26 Mar 2017
More than four million British people will get an annual pay increase of nearly £600 from next month.
The National Living Wage (NLW) is rising from £7.20 to £7.50 per hour for those aged 25 and over.
For those of us who will benefit, if you are on a 37.5 hour week it means your weekly salary goes up from £270 to £281.25 - and the annual salary jumps by £585 to £14,625.
In 2015, the then Chancellor George Osborne used the first all-Conservative Budget for nearly 20 years to announce a compulsory NLW.
The aim is for the NLW to reach £9 an hour by 2020. It effectively replaced the existing minimum wage for everyone aged 25 and above.
Independent think-tank the Resolution Foundation says NLW is set to transform Britain’s low-pay landscape.
It is expected to lift more than 800,000 workers out of low pay by 2020 – the first significant fall in the number of low-paid workers in over two decades. There are currently 5.7 million low-paid workers across Britain, three-fifths of whom are women.
The Resolution Foundation had carried out analysis which showed the impact of the NLW would vary considerably across Scotland when the £7.20 hourly rate was introduced last April.
While one-third of employees in Clackmannanshire and Dumfries and Galloway were affected, just 16% of workers in Aberdeen benefited. Edinburgh (17%), Dundee (18%) and Glasgow (19%) were also significantly lower.

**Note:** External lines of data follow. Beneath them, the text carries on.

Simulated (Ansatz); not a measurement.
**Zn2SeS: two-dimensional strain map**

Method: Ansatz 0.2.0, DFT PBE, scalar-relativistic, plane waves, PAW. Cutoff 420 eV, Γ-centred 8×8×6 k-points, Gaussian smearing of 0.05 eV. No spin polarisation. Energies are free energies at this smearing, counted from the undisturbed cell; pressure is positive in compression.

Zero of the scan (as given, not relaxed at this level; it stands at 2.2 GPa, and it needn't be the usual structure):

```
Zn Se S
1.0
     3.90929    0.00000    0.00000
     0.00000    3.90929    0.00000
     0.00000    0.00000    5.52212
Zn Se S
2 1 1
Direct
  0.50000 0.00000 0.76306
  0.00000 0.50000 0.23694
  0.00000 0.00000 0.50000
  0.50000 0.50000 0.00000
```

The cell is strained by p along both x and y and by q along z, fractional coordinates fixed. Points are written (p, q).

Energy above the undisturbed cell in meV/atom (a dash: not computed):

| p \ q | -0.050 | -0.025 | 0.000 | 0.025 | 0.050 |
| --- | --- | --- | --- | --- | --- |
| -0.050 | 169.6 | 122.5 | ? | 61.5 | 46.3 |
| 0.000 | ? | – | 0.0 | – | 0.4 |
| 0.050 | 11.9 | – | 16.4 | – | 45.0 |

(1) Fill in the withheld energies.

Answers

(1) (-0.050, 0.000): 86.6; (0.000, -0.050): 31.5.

Around 500,000 Scottish employees have been impacted by the increase.
New research from the Federation of Small Businesses (FSB) last autumn found that small firms were meeting the challenge posed by the new NLW.
The FSB study found that the majority were already paying all their staff above the NLW of £7.20 an hour.
Mike Cherry, national chairman at the FSB, said: "Small employers have stretched to meet the challenge set by the NLW, with many paying their staff more by reducing operating margins. This will get harder for many firms in later years, with the targets set in a ‘pre-Brexit-decision’ economy.
“Considering the uncertain economic climate, the Low Pay Commission must be given the opportunity to adapt the NLW target in future years so that it can be met without job losses or harming job creation. The rate of the NLW should be set at a level the economy can afford, based upon economic and not political priorities.”